Chapter 4: Reliability Flashcards
Reliability
Consistency or stability of test scores
Factors that impact reliability
When the test is administered Items selected to be included External distractions (ex- noise) Internal distractions (ex- fatigue) Person administering test Person scoring test
Two components of score
True score (representative of true knowledge or ability) Error score
Systematic error
Error resulting from receiving a different set of instructions for test
Classical test theory equation
Xi=T+E
Xi- obtained score
T- true score
E- error
What measurement error reduces
Usefulness of measurement
Generalizability of test results
Confidence in test results
Content sampling error
Difference between sample of items on test and total domain of items
How good sampling affects error
Reduces it
Largest source of measurement error
Content sampling error
Time sampling error
Random fluctuations in performance over time
Can be due to examinee (fatigue, illness, anxiety, maturation) or due to environment (distractions, temperature)
Inter-rater differences
When scoring is subjective, different scorers may score answers differently
Clerical errors
Adding up points incorrectly
Reliability (mathematic definition)
Symbol: rxx
Ratio of true score variance to total score variance (number from 0 to 1, where 0 is total error and 1 is no error)
Reliability equation
rxx= (sigma^2T)/(sigma^2X)
Reliability’s relation to error
Greater the reliability, the less the error
What reliability coefficients mean
rxx of 0.9: 90% of score variance is due to true score variance
Test-retest reliability
Administer the same test on 2 occasions
Correlate the scores from both administrations
Sensitive to sampling error
Things to consider surrounding test-retest reliability
Length of interval between testing
Activities during interval (distraction or not)
Carry-over effects from one test to next
Alternate-form reliability
Develop two parallel forms of test
Administer both forms (simultaneously or delayed)
Correlate the scores of the different forms
Sensitive to content sampling error (simultaneous and delayed) and time sampling error (delayed only)

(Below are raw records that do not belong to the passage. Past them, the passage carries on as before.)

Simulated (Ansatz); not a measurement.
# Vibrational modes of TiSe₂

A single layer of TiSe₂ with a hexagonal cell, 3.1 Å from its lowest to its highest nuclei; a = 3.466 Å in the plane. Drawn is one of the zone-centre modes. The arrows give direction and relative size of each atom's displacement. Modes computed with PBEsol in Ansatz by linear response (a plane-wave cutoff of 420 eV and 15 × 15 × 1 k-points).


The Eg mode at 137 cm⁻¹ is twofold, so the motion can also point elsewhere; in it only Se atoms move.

Things to consider surrounding alternate-form reliability
Few tests have alternate forms
Reduction of carry-over effects
Split-half reliability
Administer the test
Divide it into 2 equivalent halves
Correlate the scores for the half tests
Sensitive to content sampling error
Things to consider surrounding split-half reliability
Only 1 administration (no time sampling error)
How to split test up
Short tests have worse reliability
Kuder-Richardson and coefficient (Cronbach’s) alpha
Administer test
Compare each item to all other items
Use KR-20 for dichotomous answers and Cronbach’s alpha for any type of variable
Sensitive to content sampling error and item heterogeneity
Measures internal consistency
Inter-rater reliability
Administer test
2 individuals score test
Calculate agreement between scores
Sensitive to differences between raters